The Mabel City Council voted on Wednesday, May 14, to amend the bid for sewer and water rehabilitation and spot repairs with Jech Excavating of Elgin. The amended agreement expands the project to include an additional $431,000 using grant money from Rural Development.

In addition, another $300,000 in grant money has been set aside for use in contingencies if the project runs into unexpected roadblocks.

"We were right on that threshold to be able to do all the alternative bid items but there was some questions about where we were budget wise...so (now) we subtracted some of the grant money out of the loan money so you actually have more money available so you could actually pick up those alternative (projects) easily," said Shawn Welte of Davy Engineering, who is overseeing the project.

The four alternative bids for sewer repairs will now be part of the project. These include just over $83,000 for Locust Street, approximately $106,200 for Alpine and Railway Streets and nearly $144,000 for the Cedar Street and Newburg Avenue. Another alternative bid project included approximately $98,400 for the Maple Street water main.

"Previously (this was) just a base bid and (now we are) recommending that we award all the alternate bid items that were included in the bid which is going to cover an additional three locations on the sewer and an additional location on the water. We can go from there and we should have concurrence from Rural Development very soon where we could actually issue contracts right away," Welte added.

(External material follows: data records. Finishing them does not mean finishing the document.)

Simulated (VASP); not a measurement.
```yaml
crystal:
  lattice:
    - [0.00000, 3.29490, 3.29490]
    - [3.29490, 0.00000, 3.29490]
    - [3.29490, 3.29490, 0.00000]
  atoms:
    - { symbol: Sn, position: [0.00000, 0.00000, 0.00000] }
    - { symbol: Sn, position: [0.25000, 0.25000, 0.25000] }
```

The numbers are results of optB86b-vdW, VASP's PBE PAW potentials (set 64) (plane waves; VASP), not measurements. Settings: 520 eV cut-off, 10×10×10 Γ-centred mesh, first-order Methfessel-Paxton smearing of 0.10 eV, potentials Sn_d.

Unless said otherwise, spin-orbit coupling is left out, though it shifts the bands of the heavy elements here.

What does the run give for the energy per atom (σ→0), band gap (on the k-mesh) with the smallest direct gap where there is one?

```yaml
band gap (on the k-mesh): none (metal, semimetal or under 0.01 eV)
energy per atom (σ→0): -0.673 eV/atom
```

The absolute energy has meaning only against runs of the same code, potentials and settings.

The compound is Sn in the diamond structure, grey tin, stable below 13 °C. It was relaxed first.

"This is grant money...(if) we don't use it, we lose it," City Clerk Karen Larson clarified to council members.

Welte also noted that he and his staff will work to put together a construction schedule and will work to have the roads "cleaned up" for '50s and '60s Day in August and Steam Engine Days in September.

The project will involve some minor detours and frustration this summer throughout Mabel.

"Keep in mind there will be inconveniences along the way," said Public Works director Bob Mireau.

"The real areas that will make it inconvenient are Melby (Drive) and Minnesota (Avenue), in particular, because they are dead ends and there being numerous homes out on those locations. But we will try to stage it in sequence with the contractor to make sure that we have capable bypasses around different areas on construction," Welte said.

The council voted unanimously to award all four alternative bids, pending approval from Rural Development, which is providing the funding.

Letter from Rural Development

"Rural Development did not concur with our amendment to the engineering agreement," Larson told the council.

The amendment to the contract was made during the council's April meeting due to the extra cost of rebidding projects associated with the sewer and water project to find lower bids. The extra cost associated with rebidding the projects was around $120,000.

Mireau explained the letter further. "Rural Development looks at it as, you got a contract, you (then) align yourself with that contract, and that shouldn't need to be changed so you need to be careful about that. So they don't agree with that amendment," he said. "They basically need to agree with (it) or essentially those extra costs...we're (the city) going to have to come up with that money...and I do not know where that will come from."

Mireau reminded the council that rebidding the project saved the city a large amount of money - $160,000 on the sewer project alone - but the hard part now is getting Rural Development to concur that the rebidding expenses were necessary.

"How much money does that really cost to rebid?" asked council member Kirsten Wyffels. "Did they ever tell us that while rebidding - costs are going to incur?"

"One thing that threw me was the amount of it...120 grand," Mayor Brain Street said. "We're not talking five years worth of work here in this rebidding process and granted, they may have had to refigure/redraw a few things - but can we see an itemized list of the hours spent and what they were spent on to justify this cost?"

"Don be afraid to ask him (Welte) that," Mireau responded.

"The city is caught in the middle," Larson said. "Davey needs to work with Rural Development (on this)."

Both Mireau and Welte added that they are still working with Rural Development to find agreement on the cost.

"They're not in full agreement with us on the engineering amendment that we had discussed last time. (But) we knew they would want to go back and forth and argue with us on that," Welte told the council earlier in the meeting.